Essential Concept 45: Estimating Required Return on Equities

The CAPM is the widely used for estimating required return.

Required return:

\mathrm{E}\left({\mathrm{R}}_{\mathrm{i}}\right)\mathrm{=}{\mathrm{R}}_{\mathrm{F}}\mathrm{+\ }{\mathrm{\beta }}_{\mathrm{i}}\left[\mathrm{E}\left({\mathrm{R}}_{\mathrm{M}}\right)\mathrm{-}{\mathrm{R}}_{\mathrm{F}}\right]


The Fama–French model (FFM) is a three-factor model; it adds two premiums in addition to the equity risk: a size factor, and a value factor.

{\mathrm{r}}_{\mathrm{i}}\mathrm{=}{\mathrm{R}}_{\mathrm{F}}\mathrm{+\ }{\mathrm{\beta }}^{\mathrm{mkt}}_{\mathrm{i}}\mathrm{\ RMRF+}{\mathrm{\beta }}^{\mathrm{size}}_{\mathrm{i}}\mathrm{\ SMB+\ }{\mathrm{\beta }}^{\mathrm{value}}_{\mathrm{i}}\mathrm{\ HML}


The Pastor-Stambaugh model is an extension to the FFM; it adds a fourth factor for liquidity.

{\mathrm{r}}_{\mathrm{i}}\mathrm{=}{\mathrm{R}}_{\mathrm{F}}\mathrm{+\ }{\mathrm{\beta }}^{\mathrm{mkt}}_{\mathrm{i}}\mathrm{\ RMRF+}{\mathrm{\beta }}^{\mathrm{size}}_{\mathrm{i}}\mathrm{\ SMB+\ }{\mathrm{\beta }}^{\mathrm{value}}_{\mathrm{i}}\mathrm{\ HML+\ }{\mathrm{\beta }}^{\mathrm{liq}}_{\mathrm{i}}\mathrm{*}\mathrm{LIQ}


Build up models are similar to risk premium approaches, however they do not use betas to adjust for exposures to factors. An example is the bond yield plus risk premium approach, which is used to value the equity of companies with publicly traded debt.

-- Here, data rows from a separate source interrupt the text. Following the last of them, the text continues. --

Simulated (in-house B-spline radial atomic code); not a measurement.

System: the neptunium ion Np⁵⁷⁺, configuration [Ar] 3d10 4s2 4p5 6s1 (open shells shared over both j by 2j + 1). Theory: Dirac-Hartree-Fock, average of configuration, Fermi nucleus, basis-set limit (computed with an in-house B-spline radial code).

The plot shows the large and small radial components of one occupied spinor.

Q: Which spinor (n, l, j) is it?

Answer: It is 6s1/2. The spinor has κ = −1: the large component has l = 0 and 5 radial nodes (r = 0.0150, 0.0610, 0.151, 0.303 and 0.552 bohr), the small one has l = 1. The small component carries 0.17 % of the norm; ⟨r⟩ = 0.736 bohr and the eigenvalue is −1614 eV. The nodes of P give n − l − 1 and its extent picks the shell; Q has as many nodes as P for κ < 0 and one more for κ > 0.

Cost of equity = YTM on the company’s long-term debt + risk premium (often 3 to 4 percent)

Strengths and weaknesses:

The CAPM model is simple to use but it describes risk incompletely as multiple factors other than equity market factor drive returns.

FFM views size and value factors as compensation for risk. But, in reality, they result from market inefficiencies than act as compensation for systematic risk.